What Went Wrong? A Project Manager’s Hard‑Learned Lessons on Quality, Trust, and Code Review
A senior project manager reflects on a four‑month, 100‑person‑day software project that collapsed after launch, analyzing five critical mistakes—from neglecting quality and over‑trusting the team to lacking ownership, design, and code review—and shares the concrete steps taken to rescue the product and the key takeaways for future projects.
1. Project and Team Background
The project was a second‑stage development of a printing‑declaration system that needed to integrate with a national platform. It involved three main workflows, frequent requirement changes (over eight changes in one month), and an estimated effort of about 100 person‑days. The team consisted of three developers (two familiar with the earlier version) while the manager was juggling four concurrent projects and handled only progress coordination.
2. What I Did Wrong
2.1 Ignoring Quality for Speed
Although a detailed development plan was created and progress was tightly monitored, the focus remained on completing requirements rather than ensuring the quality of the delivered features. This led to numerous defects: a main workflow that could not be executed, a submission function that reported success without actually registering, printing data errors, synchronization failures, and database disconnections.
Reflection: Quality must not be sacrificed for speed; basic testing and core‑function stability are non‑negotiable.
2.2 Over‑Trusting the Team Without Guidance
The manager placed full trust in the three developers, assuming they could handle everything independently, but failed to provide timely direction or help when difficulties arose. Communication with the client was limited to relaying issues, leaving the developers to solve problems on their own.
Reflection: Trust should be balanced with vigilance; team members need continuous support and oversight.
2.3 No Clear Ownership
No single person was assigned responsibility for the entire project, so critical details fell through the cracks. All decisions were made informally, and the manager did not delegate authority to a dedicated lead.
Reflection: Assign clear ownership and delegate management authority to ensure accountability.
2.4 Lack of Design, Standards, and Requirement Control
Early design and planning were omitted, and no coding standards were defined. Requirement changes were communicated verbally without proper documentation, leading to chaotic development and uncontrolled scope.

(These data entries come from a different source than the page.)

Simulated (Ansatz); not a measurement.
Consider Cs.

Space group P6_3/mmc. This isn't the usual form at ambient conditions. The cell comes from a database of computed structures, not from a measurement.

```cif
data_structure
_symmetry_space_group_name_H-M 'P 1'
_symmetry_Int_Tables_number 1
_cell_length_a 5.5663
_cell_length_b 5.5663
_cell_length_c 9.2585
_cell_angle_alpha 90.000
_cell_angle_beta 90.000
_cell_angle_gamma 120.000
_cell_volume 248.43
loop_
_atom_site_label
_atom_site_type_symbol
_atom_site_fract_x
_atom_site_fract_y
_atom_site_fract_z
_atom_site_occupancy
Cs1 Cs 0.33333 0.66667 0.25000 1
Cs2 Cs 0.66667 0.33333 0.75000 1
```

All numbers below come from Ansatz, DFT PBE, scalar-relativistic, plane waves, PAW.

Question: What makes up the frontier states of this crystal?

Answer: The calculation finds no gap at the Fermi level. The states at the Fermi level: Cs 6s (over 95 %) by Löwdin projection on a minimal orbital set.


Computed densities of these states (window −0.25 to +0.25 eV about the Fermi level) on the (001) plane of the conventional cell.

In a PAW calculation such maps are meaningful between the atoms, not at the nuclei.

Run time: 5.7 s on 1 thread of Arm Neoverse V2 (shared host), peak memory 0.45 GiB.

Reflection: Conduct proper design, enforce development standards, and manage requirement changes with documented processes.
2.5 No Code Review
The manager spent only a couple of hours reviewing code after the project went live, resulting in numerous code‑quality issues such as inconsistent naming, poor reuse, and convoluted logic. The absence of regular code reviews amplified bugs and made later fixes costly.
Reflection: Implement early and continuous code reviews to improve quality and reduce rework.
3. How I Fixed the Situation
After the launch, the manager spent eight days intensively addressing the problems. He familiarized himself with all requirements, analyzed the entire codebase over three days, and performed daily code reviews and fixes—often working more than 12 hours a day alongside developers. He also optimized user‑experience issues and ensured the main workflows functioned correctly.
4. Lessons Learned
Design before development.
Delegate management authority; ensure one person is fully responsible.
Enforce code review in every situation.
Never compromise quality for speed; reject unreasonable timelines.
Control scope and document requirement changes.